Where Are They Now? Buzz Cason

1957 photo of the Casuals visiting Elvis:
Chester Power, Richard Williams, Elvis Presley and Buzz Cason, courtesy of Buzz Cason.

By Warren Kurtz

BUZZ CASON and fellow songwriter Mac Gayden hold the record for a Top 40 hit in the most consecutive decades by different performers. 50 years ago, in 1967, Nashville singer Robert Knight achieved his one hit with “Everlasting Love,” which reached number 13. In 1972, Carl Carlton’s cover reached number 6. In 1981, the song was turned into a duet by Rex Smith and Rachel Sweet, which reached number 32. In 1995, Gloria Estefan brought the song to number 27. Goldmine spoke with Buzz Cason about this hit song, his early days in Tennessee with Elvis Presley, compositions for Jan & Dean, Ronny & the Daytonas, and Martina McBride, studio work including Beatles covers, his publishing success, and his new CD “Passion.”

 

GOLDMINE: On Saturday, September 27, 2003, we saw Robert Knight perform “Everlasting Love” at the Vanderbilt halftime show in Nashville. Our daughter Brianna got to play the high trumpet parts at the end. She and her band mates were amazed at rehearsal after hearing Robert. They exclaimed, “That’s the voice from the record.”

Buzz Cason: I was at the halftime show too. What a rare performance we caught. Robert was an assistant in the chemistry department and then a groundskeeper at Vanderbilt. He knew band director Dr. Sagen. It was good to hear all the instruments at the show too, including Bob Babbitt as a guest on bass. On the original record Norbert Putnam played bass and he later produced “Margaritaville” with David Briggs. On congas and drums we had Kenny Buttrey, who also later recorded with Jimmy Buffett, but prior to that was known for his work on “Oh, Pretty Woman.” Carol Montgomery and I were on background vocals, all at Foster Studio in downtown Nashville.

 

GM: The flip side, “Somebody’s Baby,” has a gospel feel like “People Get Ready.” Robert delivered upper range emotion, like Smokey Robinson in the song.

BC: It was strictly a flip side, something easy to sing. I wrote both sides of the single with Mac Gayden, who later went on to the groups Area Code 615 and Barefoot Jerry. A few of our compositions were recorded by the Love Affair in England, who had a hit there with “Everlasting Love.”

 

GM: “Everlasting Love” became a hit three more times in the U.S. over the next three decades. Congratulations.

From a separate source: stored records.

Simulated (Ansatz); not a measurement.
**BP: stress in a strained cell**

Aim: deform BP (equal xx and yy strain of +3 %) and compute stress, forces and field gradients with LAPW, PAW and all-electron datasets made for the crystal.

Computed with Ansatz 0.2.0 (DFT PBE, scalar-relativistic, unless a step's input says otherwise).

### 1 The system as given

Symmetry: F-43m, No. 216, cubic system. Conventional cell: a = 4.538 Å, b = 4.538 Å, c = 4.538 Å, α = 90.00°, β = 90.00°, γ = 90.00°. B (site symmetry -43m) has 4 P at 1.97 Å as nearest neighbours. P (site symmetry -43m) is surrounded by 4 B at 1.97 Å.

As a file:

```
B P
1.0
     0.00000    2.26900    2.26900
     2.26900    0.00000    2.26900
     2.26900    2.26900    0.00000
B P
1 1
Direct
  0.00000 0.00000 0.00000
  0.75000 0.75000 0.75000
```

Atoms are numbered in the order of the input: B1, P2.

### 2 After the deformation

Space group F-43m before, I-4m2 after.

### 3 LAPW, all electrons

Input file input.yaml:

BC: Thank you. Carl’s version in the ‘70s was recorded at my studio, Creative Workship, in Berry Hill, Tennessee. Bergen White did the strings and I sang background vocals with Bergen. For the ‘80s version, I was in New York when they mixed that duet. What was nice is the that it also was on two different albums, both Rex’s and Rachel’s. Then, what a break we got in the ‘90s when Gloria recorded it, as it went international in the Latin market too. In the Estefan’s Broadway musical, “On Your Feet,” there is a young girl who sings it. I’d sign her in a minute if I still had a record company. As a surprise, from friends of mine, I got to meet the cast.

 

GM: You had two record labels, both with Top 100 singles in 1967, that I still hear on beach music and oldies shows.

BC: Yes, in addition to Robert’s “Everlasting Love” on our Rising Sons label we had the Elf label with Clifford Curry’s “She Shot a Whole in My Soul” that year.

 

GM: Elf was with Bobby Russell. I really enjoyed your and Bobby’s song “Popsicle” for Jan & Dean, their final Top 40 single, after Jan’s car accident. It was fun to hear on the radio in the summer of 1966.

BC: We had that one in the can for quite a while, going back to the “Drag City” album days. We also wrote “Tennessee” for them, which came out in 1962, my first year associated with Liberty records in California, there through 1964.

 

GM: Speaking of 1964, in your “Rock ‘n Roll Dream” book I read about your work on one of my favorite Beatles covers, “She Loves You,” which made their “Greatest Hits” album versus the single “All My Loving” / “Do You Want to Know a Secret.”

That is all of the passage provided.